Judge suggests Xinhua is a propaganda arm of Chinese government
Straight.com
by CHARLIE SMITH on FEB 15, 2013 at 1:42 PM
Vancouver immigration lawyer Richard Kurland’s Lexbase newsletter always includes some juicy tidbits—and his latest is no exception.
He highlights a Federal Court of Canada ruling by Justice Richard Mosley last month suggesting that a well-known Chinese news agency is disseminating propaganda.
It involved an appeal from an HIV-positive, Guangdong-born refugee claimant named Liyung Yang. She claimed that she was fleeing persecution because she belongs to Falun Dafa.
An immigration officer cited a Xinhua article, which reported that “China was making efforts to assist those living with HIV/AIDS.”
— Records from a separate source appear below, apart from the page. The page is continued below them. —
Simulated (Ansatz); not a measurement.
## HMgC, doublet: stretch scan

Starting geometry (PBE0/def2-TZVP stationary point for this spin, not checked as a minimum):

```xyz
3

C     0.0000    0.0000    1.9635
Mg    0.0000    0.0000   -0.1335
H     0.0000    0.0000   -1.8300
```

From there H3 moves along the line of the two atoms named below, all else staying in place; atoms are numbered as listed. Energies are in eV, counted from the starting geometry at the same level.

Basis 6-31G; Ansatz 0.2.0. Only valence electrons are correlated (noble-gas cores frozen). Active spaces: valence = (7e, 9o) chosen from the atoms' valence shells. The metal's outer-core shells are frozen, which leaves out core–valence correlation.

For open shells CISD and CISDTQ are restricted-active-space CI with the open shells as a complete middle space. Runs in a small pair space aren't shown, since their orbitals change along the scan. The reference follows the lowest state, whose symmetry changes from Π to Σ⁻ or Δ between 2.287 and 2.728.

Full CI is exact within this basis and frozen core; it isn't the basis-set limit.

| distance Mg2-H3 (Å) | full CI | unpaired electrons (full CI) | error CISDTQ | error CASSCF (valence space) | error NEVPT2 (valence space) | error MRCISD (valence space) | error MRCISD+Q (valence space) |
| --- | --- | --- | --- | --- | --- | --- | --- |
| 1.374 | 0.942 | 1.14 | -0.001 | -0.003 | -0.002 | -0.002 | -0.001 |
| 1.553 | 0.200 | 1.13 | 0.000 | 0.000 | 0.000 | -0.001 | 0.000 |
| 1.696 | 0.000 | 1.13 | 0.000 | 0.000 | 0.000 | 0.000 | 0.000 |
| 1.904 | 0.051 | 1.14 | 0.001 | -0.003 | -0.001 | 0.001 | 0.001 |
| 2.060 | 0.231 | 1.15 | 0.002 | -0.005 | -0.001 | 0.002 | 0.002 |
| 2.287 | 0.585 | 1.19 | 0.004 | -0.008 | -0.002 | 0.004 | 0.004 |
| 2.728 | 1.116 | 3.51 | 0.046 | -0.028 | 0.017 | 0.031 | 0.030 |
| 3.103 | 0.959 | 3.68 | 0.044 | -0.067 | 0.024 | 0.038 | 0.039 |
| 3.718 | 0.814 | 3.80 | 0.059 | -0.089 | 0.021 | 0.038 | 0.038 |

In dismissing the woman’s appeal—and, in essence, condemning a Falun Dafa follower to be shipped back to China—Mosley wrote:
“I am not persuaded that the Court should instruct Immigration Officers to, as a general principle, treat as suspect any information disseminated by a government owned and controlled news agency such as Xinhua. It may be propaganda in the sense that its publication is intended to present the government in a positive light. That is a phenomenon not unique to China.”
In other words, it’s okay for Citizenship and Immigration Canada to rely on information from Xinhua and other government-owned news agencies in making decisions, but recognize that it could be propaganda.
In a previous life, Mosley was an assistant deputy minister in the Department of Justice.